Social Conflict Over Authority

We know how the war ended, but there’s trouble before peace. The three men elected to run the barracks learn they have a spy in their midst. They lead the men into enmity again our protagonist because he has it so much better than they do and because he humiliates their claims to rule with the consent of the people—in short, he shows them up.

The twin principles of America, the justice of American equality and the freedom to do as one pleases so long as one does not harm others, come into conflict, and the possibility for tragedy arises rather too quickly for comfort. Funny as the story is, bracing as the heroism of the men is, they are far from perfect.

Different men deal with prison differently. Sefton has turned to satisfying the usual vices of men: booze, gambling, and ogling the woman side of the camp. He’s all about the pleasures of the body and does not have to moralize with anyone to get customers. He does it for a price, this humanist, and lives well off the proceeds! Is he not doing well by doing good, the very model of a capitalist entrepreneur?

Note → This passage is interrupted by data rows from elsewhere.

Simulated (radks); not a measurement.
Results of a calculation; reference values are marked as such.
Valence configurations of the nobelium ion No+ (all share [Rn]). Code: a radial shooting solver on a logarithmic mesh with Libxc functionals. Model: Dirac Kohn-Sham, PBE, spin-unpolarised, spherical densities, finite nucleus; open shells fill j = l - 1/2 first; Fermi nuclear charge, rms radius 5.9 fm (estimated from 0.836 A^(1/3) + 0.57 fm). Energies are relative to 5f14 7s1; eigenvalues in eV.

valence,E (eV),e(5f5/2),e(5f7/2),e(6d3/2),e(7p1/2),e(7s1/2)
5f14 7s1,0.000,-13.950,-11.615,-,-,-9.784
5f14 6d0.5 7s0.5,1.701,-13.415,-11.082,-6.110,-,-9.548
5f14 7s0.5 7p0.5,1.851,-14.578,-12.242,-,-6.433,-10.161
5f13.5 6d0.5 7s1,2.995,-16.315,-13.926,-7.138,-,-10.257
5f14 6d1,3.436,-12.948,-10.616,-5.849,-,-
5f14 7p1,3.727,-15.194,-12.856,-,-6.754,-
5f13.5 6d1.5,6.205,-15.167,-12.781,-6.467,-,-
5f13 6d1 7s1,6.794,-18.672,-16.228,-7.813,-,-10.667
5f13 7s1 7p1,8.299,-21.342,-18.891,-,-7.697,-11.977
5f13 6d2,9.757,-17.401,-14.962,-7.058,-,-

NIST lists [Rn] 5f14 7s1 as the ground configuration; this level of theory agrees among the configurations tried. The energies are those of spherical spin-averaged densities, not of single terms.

He bribes the German guards to look the other way and spends his money on the foolish luxuries that are the only diversion in the camp. When life gives the POWs potato soup, they make a washbasin out of it. When life gives him potato shavings, he makes booze out of them. He does not respect the hierarchy of the prisoners: he reminds them, as soon as he arrives, his few possessions had been stolen, and where had all their professions of justice and brotherhood been then?

This man lives off his brains and has ideas about making a profit. He is a realist. He despises people who try to escape. They’re getting themselves killed and everyone worships them as heroes. For what? Even if they escape, they’d just be shipped back to war and end up in the same place, if not worse.

He stretches matters out of jealousy—they are, after all, admired and he is despised, if envied. When a new man is brought in who deserves the hero treatment he receives, our man has recourse to the basest class resentment. He consistently takes the low view of things. He has lots of stuff, but no class. Nobody likes him.

He dislikes them back. They’re suckers, for his business as much as for heroes. He does as all clever kids do, taking recourse to sarcasm. He cannot rule them because of their low opinion of him, but he wants to humiliate them for their stupid hopes. He will bring them down to his level.

He bets against their daring heroes, the last best hope of freedom, they think, and wins. Do they have recourse to more brains to improve their schemes? No, in their own resentment, they turn on him. He gets what he deserves: he treated them as fools and they live down to his expectations.

The Moral and Political Responsibilities of Freedom

You can see how this threatens to turn ugly. Now, this man is not exactly immoral—he’s certainly not hurting people. But he has presumed too much on the American freedom to live as one pleases. In attacking the rationality of their hopes, he has weakened their belief in the laws by which they tolerated him.

He has presumed too much on the American freedom to live as one pleases.

After all, he was free to prosper just like them, free not to give a damn just like they were free to hope, and they did business together freely. His brains and wealth were a nuisance, maybe, but not a humiliation. Then he went too far in showing that they need him and he despises their neediness.

Only when he realizes how humiliating it is that his fellow Americans think him a traitor does he realize to what extent his self-respect depended on their good opinion of him. They thought him clever, but now they think him contemptible, more so than their enemies and captors.

This crisis turns the apolitical opportunist, always looking for an advantage, into a detective, if for very selfish reasons. He is not more moral now than before, but he does not like to be played for a fool. He had been ostentatious to the point of stupidity. Now he knows that he has been set up by a real traitor and has to find him out and deal with him the right way. He has finally a common good with his fellow Americans.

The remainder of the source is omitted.